The Santa Claus-themed business which faced bankruptcy due to more than 200,000 euros in unpaid back taxes was saved by a new business partner.

Joulupukki ja Lapin Safarien toimitusjohtaja Jyrki Niva
Santa Claus and head of Lapland Safaris Group Jyrki Niva Image: Lapin Safarit

Lapland Safaris Group announced that it has bought a majority of shares in Diandoria, the company behind the Rovaniemi-based Santa Claus Office, saving the company from bankruptcy.

Last week a district court declared Dianordia bankrupt due to an outstanding tax debt of 206,000 euros.

In May, the Finnish Tax Administration had threatened the company with the move unless it paid up. With no payment forthcoming, tax officials launched the bankruptcy process at the end of July.
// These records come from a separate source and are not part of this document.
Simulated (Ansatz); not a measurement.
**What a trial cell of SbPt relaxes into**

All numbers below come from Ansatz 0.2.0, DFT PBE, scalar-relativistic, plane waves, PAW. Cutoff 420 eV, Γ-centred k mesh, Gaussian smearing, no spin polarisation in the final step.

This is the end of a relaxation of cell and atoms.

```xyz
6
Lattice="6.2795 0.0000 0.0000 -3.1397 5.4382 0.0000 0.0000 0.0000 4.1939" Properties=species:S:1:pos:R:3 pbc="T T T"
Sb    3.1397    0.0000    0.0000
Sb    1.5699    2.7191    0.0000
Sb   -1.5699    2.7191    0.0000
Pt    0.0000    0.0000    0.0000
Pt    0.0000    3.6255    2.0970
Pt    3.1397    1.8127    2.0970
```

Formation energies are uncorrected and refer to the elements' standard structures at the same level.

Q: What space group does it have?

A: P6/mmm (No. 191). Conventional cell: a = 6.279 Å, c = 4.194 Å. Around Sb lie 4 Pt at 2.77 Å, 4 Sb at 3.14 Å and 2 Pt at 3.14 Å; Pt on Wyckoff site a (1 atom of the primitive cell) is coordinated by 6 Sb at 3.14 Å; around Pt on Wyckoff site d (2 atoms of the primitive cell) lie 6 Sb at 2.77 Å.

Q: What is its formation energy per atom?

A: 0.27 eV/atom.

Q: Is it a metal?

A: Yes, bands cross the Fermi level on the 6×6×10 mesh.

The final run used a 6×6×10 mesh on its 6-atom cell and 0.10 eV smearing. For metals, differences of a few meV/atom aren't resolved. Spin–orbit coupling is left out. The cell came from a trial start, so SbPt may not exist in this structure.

Dianordia has now paid the back taxes and the company's bankruptcy status was removed.

"With this acquisition we want to make sure that the tale of Christmas and Santa Claus continues, evolves and lives well in the Santa Claus Village in the future," Jyrki Niva, the CEO of Lapland Safaris Group said in a statement.

Bankruptcy made world headlines

The news that the Santa Claus Office was bankrupt and going out of business made international headlines last week.

Santa Claus Office is the oldest of three Rovaniemi companies offering tourists a chance to meet and pose for a photo. The tourist attraction draws 300,000 visitors every year, and has hosted dignitaries like Chinese President Xi Jinping and President of India Pranab Mukherjee.

But business in Finnish Lapland has suffered a recent decline, particularly with Russian tourists.